For example, assuming that $d=64$-bits are used to represent "real numbers" as floating point numbers in computations, $m=48$ bits may be allocated to the mantissa, allowing the numerator to be $2^{48}$ yielding approximately $14$ digits of base-ten specificity to the numerator; this leaves $d-m=16$ bits to the exponent which may be signed (+/-) yielding a range of -32768 to +32767.
In this case, the floating point number is in the range $n\times 2^{d-m}$, where $-(2^{47} \le n \le +(2^{47}-1)$, and ${-32768} \le d \le {32768}$.

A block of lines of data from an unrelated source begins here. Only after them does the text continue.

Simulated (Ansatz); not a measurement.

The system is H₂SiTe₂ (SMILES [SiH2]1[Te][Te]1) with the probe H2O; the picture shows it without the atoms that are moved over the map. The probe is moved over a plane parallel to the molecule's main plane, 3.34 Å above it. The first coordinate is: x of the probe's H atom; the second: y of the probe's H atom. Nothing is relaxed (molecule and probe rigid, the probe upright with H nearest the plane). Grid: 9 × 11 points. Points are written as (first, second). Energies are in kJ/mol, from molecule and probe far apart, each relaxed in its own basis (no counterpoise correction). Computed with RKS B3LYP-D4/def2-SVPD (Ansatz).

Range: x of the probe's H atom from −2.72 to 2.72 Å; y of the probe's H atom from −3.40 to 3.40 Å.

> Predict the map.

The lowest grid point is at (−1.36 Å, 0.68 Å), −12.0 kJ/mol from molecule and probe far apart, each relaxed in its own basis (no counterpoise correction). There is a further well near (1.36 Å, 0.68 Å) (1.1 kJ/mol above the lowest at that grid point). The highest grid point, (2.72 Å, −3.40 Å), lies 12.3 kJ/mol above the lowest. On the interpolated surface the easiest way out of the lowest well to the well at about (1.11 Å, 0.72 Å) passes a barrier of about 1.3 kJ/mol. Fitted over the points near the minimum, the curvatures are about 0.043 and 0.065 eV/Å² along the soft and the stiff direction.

If the total number of bits is $d$, the number of bits allocated to the exponent, $m$, may be decreased while simultaneously increasing the number of bits, $d-m$, allocated to the mantissa, increasing the "precision" of the numerator while decreasing the range over $\mathbb{R}$ spanned by this particular approximating set of {0,1}$^m \times ${0,1}$^{d-m}$ (which is not equivalent to $\mathbb{Q}$, as I erroneously stated originally)
Thus every numerical simulation is already, in a way, based on $\mathbb{Q}^d$ when models of $d$-dimensional systems are created and iterated using Euler or Runge-Kutta of whatever order.